The Kitchen Garden – making room for more veg
PUBLISHED: 12:42 14 April 2015 | UPDATED: 12:42 14 April 2015
Belinda Gray’s guide to growing your own
Once the grow-your-own bug has gripped you there is no turning back.
You’ll find your horticultural eye casting over every possible space in the garden to sow a pack of seeds, plant up plug plants, build wigwam supports and train fruit branches along your sunniest walls.
We all have different growing space so whether it be increasing raised beds, digging up a field or planting up pots and hanging baskets – think about your growing space and making the very most of it.
Walls, borders, frames and pots
Vegetable and fruit crops require an open aspect, ideally with exposure to five or six hours of sunlight a day. Shade is not a disaster and green leafy crops like chard, spinach and salad leaves as well as beets, beans, broccoli and radish cope well with a shady site.

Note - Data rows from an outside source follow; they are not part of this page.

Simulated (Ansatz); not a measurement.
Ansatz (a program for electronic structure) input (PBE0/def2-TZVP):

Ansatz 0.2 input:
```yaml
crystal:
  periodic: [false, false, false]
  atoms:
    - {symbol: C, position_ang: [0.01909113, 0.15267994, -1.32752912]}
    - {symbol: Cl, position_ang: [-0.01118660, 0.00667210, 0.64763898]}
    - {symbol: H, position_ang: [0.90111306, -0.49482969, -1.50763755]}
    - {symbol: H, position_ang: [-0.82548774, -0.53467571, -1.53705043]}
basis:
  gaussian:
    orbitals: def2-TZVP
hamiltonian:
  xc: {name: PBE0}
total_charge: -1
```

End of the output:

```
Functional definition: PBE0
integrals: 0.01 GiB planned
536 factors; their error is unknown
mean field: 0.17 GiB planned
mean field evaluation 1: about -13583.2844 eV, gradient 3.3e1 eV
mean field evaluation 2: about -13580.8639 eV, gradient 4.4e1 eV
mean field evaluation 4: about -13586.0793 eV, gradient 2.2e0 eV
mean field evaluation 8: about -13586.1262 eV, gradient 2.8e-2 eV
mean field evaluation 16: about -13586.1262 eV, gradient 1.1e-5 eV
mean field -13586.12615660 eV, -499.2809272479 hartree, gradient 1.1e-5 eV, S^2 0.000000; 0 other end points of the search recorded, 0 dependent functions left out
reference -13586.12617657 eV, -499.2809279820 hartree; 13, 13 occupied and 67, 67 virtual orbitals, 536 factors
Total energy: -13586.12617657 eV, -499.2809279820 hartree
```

If there is space in your borders try planting amid non-edible plants as the great potager gardener Joy Larkcom always did so attractively. The vibrancy of red chard leaves, willowy foliage of Florence fennel and spiky leaves of the globe artichoke all look stunning in the herbaceous border. Try using path edges and borders for creeping herbs like thyme, Alpine strawberry (Fragaria vesca) dwarf lavender and clumps of fragrant garlic chives – they fill gaps and happily self-seed.
Get out a compass and find north, then establish your south and west-facing areas. Accompanied with shelter these are optimum sites for fruit growing. You may not have wonderfully warm walls, but sturdy fence panels or trellis frames can host a profusion of well-trained fruit grown as fans, espaliers or cordons.
Source award winning and vigorous varieties from specialist fruit nurseries buying bare root for winter planting or more mature container-grown trees or bushes, to re-plant at any time of year. Dig in wooden posts and wire fencing along sunny paths – it’s amazing how many fruits like apples, pears, plums and greengages can be grown on closely spaced cordons.
I enjoy growing as many crops against supports as I can. It adds structure to the garden and the climbing French, Borlotti and runner beans look so pretty when in flower. Use willow, hazel or simple bamboo dug in deeply to avoid crashing over during a windy week. Mini squash and pumpkins of the trailing variety can be snaked upwards, as can the fabulous climbing courgette Trombocino, outdoor cucumber, and, of course, fragrant sweet peas.
Pots and containers are available in so many shapes, styles and sizes adding design interest to your garden. Most kitchen garden crops can be successfully grown in containers, although always follow a few simple rules.
Pots must be free draining, so ensure there are holes in the base. If not, perforate them yourself. Crocks or pebbles in the bottom also stop roots sitting in water, so add them as you fill up with a high fibre, multi-compost.
Pots can dry out with alarming speed on a warm, summer’s day. Line them with a thick layer of perforated plastic to minimize evaporation. Once plants are thriving, mulch the surface too, conserving moisture in the soil with a thick 5-10cm layer – a useful way to reduce watering.